Restaurant industry association Visita trawled jobs figures from Statistics Sweden, the official statistics bureau in Sweden, to look at who had stood to gain from the slash in restaurant VAT. The review showed that young people and employees born abroad had taken on the lion's share of the 8,000 news jobs created in the sector in 2012,
Visita has, however, been criticized in the past for politicizing statistics, the TT news agency noted.
On Thursday, the Visita CEO said that the upswing was proof that the centre-right government's move to cut the restaurant VAT had had the desired effect of jobs creation. The 8,000 news jobs represent a nine-percent increase in employment opportunities. Half of the jobs went to jobseekers younger than 24, while 3,000 new staff members were born abroad.
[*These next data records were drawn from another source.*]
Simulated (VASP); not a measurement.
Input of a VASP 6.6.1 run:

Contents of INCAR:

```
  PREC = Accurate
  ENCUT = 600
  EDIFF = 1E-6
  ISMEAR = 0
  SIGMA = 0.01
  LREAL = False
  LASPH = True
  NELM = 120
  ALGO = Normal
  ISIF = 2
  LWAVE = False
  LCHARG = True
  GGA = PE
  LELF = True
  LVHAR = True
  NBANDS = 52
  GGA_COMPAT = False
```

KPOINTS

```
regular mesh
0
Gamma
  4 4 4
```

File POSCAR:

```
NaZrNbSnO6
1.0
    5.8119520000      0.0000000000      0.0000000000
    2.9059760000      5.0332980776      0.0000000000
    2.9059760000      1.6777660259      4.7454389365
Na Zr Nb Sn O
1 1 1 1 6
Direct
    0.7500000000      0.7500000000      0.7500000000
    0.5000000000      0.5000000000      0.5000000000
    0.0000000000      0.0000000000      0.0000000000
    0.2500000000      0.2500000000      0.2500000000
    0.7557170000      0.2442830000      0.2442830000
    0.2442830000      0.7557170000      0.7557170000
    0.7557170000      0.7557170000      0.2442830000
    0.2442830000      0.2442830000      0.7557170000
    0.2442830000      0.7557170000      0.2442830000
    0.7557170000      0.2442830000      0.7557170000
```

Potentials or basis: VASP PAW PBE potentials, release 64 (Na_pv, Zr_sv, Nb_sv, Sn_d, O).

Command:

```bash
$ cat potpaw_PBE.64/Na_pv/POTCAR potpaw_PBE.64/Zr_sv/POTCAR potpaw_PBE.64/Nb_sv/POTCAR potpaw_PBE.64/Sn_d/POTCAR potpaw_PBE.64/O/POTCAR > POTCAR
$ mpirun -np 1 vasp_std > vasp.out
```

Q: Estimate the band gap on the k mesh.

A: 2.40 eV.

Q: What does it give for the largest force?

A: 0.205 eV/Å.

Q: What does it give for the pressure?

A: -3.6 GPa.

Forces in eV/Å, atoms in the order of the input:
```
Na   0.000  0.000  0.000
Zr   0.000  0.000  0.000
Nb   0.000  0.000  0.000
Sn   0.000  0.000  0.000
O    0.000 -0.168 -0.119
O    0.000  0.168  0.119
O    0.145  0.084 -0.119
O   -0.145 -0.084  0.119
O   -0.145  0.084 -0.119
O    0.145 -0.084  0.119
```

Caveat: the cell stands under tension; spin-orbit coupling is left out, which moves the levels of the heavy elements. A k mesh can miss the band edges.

The government's decision to cut restaurant VAT would be reversed by a left-wing government if the Social Democrats win the September elections. The main opposition party has said that reinstating VAT would be used to finance a 90-day jobs or education guarantee for young out-of-work Swedes.
The Visita CEO on Thursday lamented the effects of any such reform.
"The restaurant industry is an important road into the labour market for both young people and people born abroad," Eva Östling said, adding that reinstated VAT would hit those two groups the hardest, especially if a left-wing government also increased employers' social security contributions for young staff.